As you might guess, morale was low on the fifth floor of the MOD during the week following Party conference, and depreciated by the day. The story broke on the last day of conference and nine days of intense media coverage later, Liam Fox had resigned.
Such was the deluge of press interest I flippantly commented to one of the Defence Ministers 'You know its bad when you have to reach for the Beano to read a paper without mention of Liam on the front cover'.
I will leave it to others to comment on the naïvety of employing a so-called "off the record" advisor, the manner of Liam Fox's departure and the political fallout for the factions across the Tory spectrum. I will say, however, that it does not take an armchair general to recognise the utter chaos Labour brought to the MOD. In just 15 months the Main Building is starting to look and feel and operate in a modern, professional and effective style that has been absent for over a decade.
Let's not forget, under Labour the MOD’s responsibility for managing budgets was removed and given to the Treasury. The Defence Secretary did not even chair or attend the department's main decision making body, the Defence Board. It was also under Labour that our valiant armed forces were committed to campaigns in Iraq and Afghanistan, neither of which had a coherent post conflict plan.

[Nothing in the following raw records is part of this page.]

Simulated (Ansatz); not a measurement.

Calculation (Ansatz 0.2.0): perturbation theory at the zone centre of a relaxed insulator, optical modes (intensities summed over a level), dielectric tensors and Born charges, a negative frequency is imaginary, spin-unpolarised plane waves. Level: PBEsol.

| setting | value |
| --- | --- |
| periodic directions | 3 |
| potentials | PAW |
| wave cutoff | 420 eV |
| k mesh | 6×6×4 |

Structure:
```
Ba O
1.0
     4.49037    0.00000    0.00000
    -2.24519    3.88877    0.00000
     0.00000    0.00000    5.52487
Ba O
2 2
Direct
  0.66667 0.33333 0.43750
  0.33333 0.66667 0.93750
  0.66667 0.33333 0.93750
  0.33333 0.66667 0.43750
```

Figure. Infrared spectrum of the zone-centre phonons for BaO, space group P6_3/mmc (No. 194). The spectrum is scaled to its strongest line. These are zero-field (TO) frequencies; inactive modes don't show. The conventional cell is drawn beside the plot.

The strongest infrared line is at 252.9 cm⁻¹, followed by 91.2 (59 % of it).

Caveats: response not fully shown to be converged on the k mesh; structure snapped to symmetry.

Today, Labour complain about the content of the SDSR but over a decade, they never conducted their own review. They whinge about the delay in aircraft carrier build, having deliberately introduced delays in construction, increasing costs by over £1bn. And they quibble over the detail of the Armed Forces Covenant, having failed to find time during 13 years in office to introduce the legislation themselves. It was a rather miserable legacy that Liam Fox and his Ministers inherited in May 2010: Labour's dodgy dossiers, 'in Helmand without firing a shot', part time Defence Secretaries and a plan (quickly reversed) to cut all TA training, to name but a few.
Since then, costly procurement overruns have been brought under control, overdue restructuring of all three services has taken place, the role of reserves has been bolstered, our Defence Export Programme has expanded, support for small businesses has increased, the operational allowance has doubled and the injustice done to the pilots killed, and their families, in the Mull of Kintyre tragedy has been reversed.
In addition, the design of our aircraft carriers has been altered so it is now interoperable with the French Rafelle and US F18 as well as a more potent version of the F35. The Royal Navy will continue our nuclear at sea deterrence, receiving six state of the art Type 45 destroyers and seven world class Astute Submarines. The Army is undergoing a long overdue re-structuring, a basing review that will finally see troops return from Germany and the upgrading of the Warrior APC fleet. The RAF will see their battle tested Typhoons upgraded to fire Storm shadow and Brimstone missiles. A400 Transport aircraft will replace the ageing Hercules fleet and Voyager A340 aircraft are now coming on line to replace the old Tri-star troop carriers.
Of course it would be remiss not to mention cuts in manpower, equipment platforms and procurement programmes but you can’t be strong militarily if you are broke and these tough decisions taken by the Defence team over the last year were the very ones Labour avoided over the last decade and which led to the £38bn MOD black hole and the department ending up in such a mess. It is then all the more remarkable that the Defence budget is now back on track.
The baton is now handed to Philip Hammond, who is regarded as one of the Government’s most assured and confident performers. And whilst his experience with the defence world might be limited, he was, in Opposition, the Shadow Chief Secretary to the Treasury and therefore already familiar with what has been the MOD's achilles heel – it’s inability to spend money wisely. He also inherits a workable, if cash strapped, defence strategy which he would be wise to continue. His biggest challenge will be extracting our troops from Afghanistan before the weak, over-centralised pillars of governance collapse – but that challenge is at least another 15 months away.